August 20, 2014

Lucha Xtreme, WWE give fans a double dose of pro-wrestling action

Lance Cardoza hangs outside the Lucha Xtreme dressing room decked out in a full tuxedo, which seems out of place in the catacomb of hallways beneath Chukchansi Park.

Cardoza isn't sure of his role in the night's event, set to begin just after the Fresno Grizzlies game, but he is Lucha Xtreme's president, CEO and commissioner and that means he may have to step in if there are any problems during the matches. He needs to look good for this special promotional event, held after the Grizzlies game on Aug. 14.

"There are some problem makers," Cardoza says, his smile hinting at the ensuing theatrics. "It's what they call an angle in the business."

That business is professional wrestling, and fans can get a double dose of it in the next two weeks, starting with WWE Live Sunday night at the Save Mart Center. Lucha Xtreme then will stage its Battle for the Gold tour Aug. 30 at the Hanford Civic Center Auditorium.

Lucha Xtreme is one of the few independent wrestling organizations to televise its events. It broadcasts at 9 p.m. Saturdays on KAIL (Channel 7.1) and has on-demand viewing and monthly pay-per-view matches on its website, www.luchaxtreme.com.

The organization is affiliated with Fresno's Pro Wrestling Training Center and serves as a farm league for the larger wrestling organizations, Cardoza says. Mostly that's World Wrestling Entertainment.

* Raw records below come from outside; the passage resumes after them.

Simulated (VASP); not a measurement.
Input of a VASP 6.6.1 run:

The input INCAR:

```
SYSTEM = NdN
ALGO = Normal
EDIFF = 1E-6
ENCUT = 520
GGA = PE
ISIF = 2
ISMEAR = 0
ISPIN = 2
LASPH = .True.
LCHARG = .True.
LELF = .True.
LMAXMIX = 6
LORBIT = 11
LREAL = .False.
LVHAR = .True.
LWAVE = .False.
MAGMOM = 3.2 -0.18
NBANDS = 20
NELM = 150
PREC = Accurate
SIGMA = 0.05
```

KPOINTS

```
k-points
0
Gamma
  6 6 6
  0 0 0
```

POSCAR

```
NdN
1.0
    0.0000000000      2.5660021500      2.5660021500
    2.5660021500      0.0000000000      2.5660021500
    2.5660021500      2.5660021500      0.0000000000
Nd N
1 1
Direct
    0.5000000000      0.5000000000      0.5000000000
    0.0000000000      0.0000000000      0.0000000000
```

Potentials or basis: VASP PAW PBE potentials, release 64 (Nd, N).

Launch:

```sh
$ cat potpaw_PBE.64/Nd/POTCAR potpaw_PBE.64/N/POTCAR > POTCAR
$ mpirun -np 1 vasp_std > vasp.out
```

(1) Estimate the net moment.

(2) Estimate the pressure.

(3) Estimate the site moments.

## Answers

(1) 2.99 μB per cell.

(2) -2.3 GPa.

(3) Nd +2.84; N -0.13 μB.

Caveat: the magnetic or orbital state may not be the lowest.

WWE is the standard-bearer for the industry — an entertainment and television franchise that stages about 320 events each year and has launched the careers of superstars such as Dwayne "The Rock" Johnson and John Cena.

Cena will be on hand for the WWE Live event Sunday night. WWE consistently draws some of the arena's largest crowds and has loyal fans, including Lucha Xtreme wrestlers like "Money" Mike Rayne.

"Every week, I can't wait for (WWE's) Monday Night Raw," says Rayne, who moved to Fresno 10 years ago to train to become a professional wrestler.

He would like to make it to WWE. He's tried out and has worked as an extra during local live tapings. But the opportunities are scarce.

"There's only so many spots up there," Rayne says.

Still, he is a professional wrestler. He travels hundreds of miles each weekend to compete with independent outfits like Lucha Extreme. It's a lot like a touring stand-up comic or musician, he says. There's plenty of carpooling with other wrestlers.

When he's not traveling, Rayne is in the gym three or more hours each day doing drills and working on his cardio. That's when he's not too beat up to train.

Wrestling matches may be staged, but the athleticism and danger are real.

JR Kratos — who wrestles as the God of War — broke both wrists and his foot while in the ring. The Grizzlies match was his first time back since the injury, although the cast he wore was just a prop, which he played up to get sympathy from the fans.

That kind of acting is as important as the action, says Kratos, whose name fits his physique. He was a body builder and boxer before he started wrestling professionally 21/2 years ago. Recently, he returned from a private tryout at the WWE's training facility in Florida.

Kratos follows the WWE superstars both as a fan and a student.

"You're always studying, always trying to evolve your character," he says.

Being a pro wrestler is more than knowing how to take a hit or getting smashed into the mat without blacking out, Cardoza says. With Lucha Xtreme, wrestlers learn how to develop a character and tell a story while in the ring. It's something WWE owner Vince McMahon excels at doing.

"I look at what Vince does and what WWE does. They transcended pop culture when they did Wrestlemania 1," Cardoza says.

"Really, their story is our story. We modeled what we do after a huge, successful company."

The big difference here is the working budget.

"We're not WWE," he says. "But we sign guys to WWE."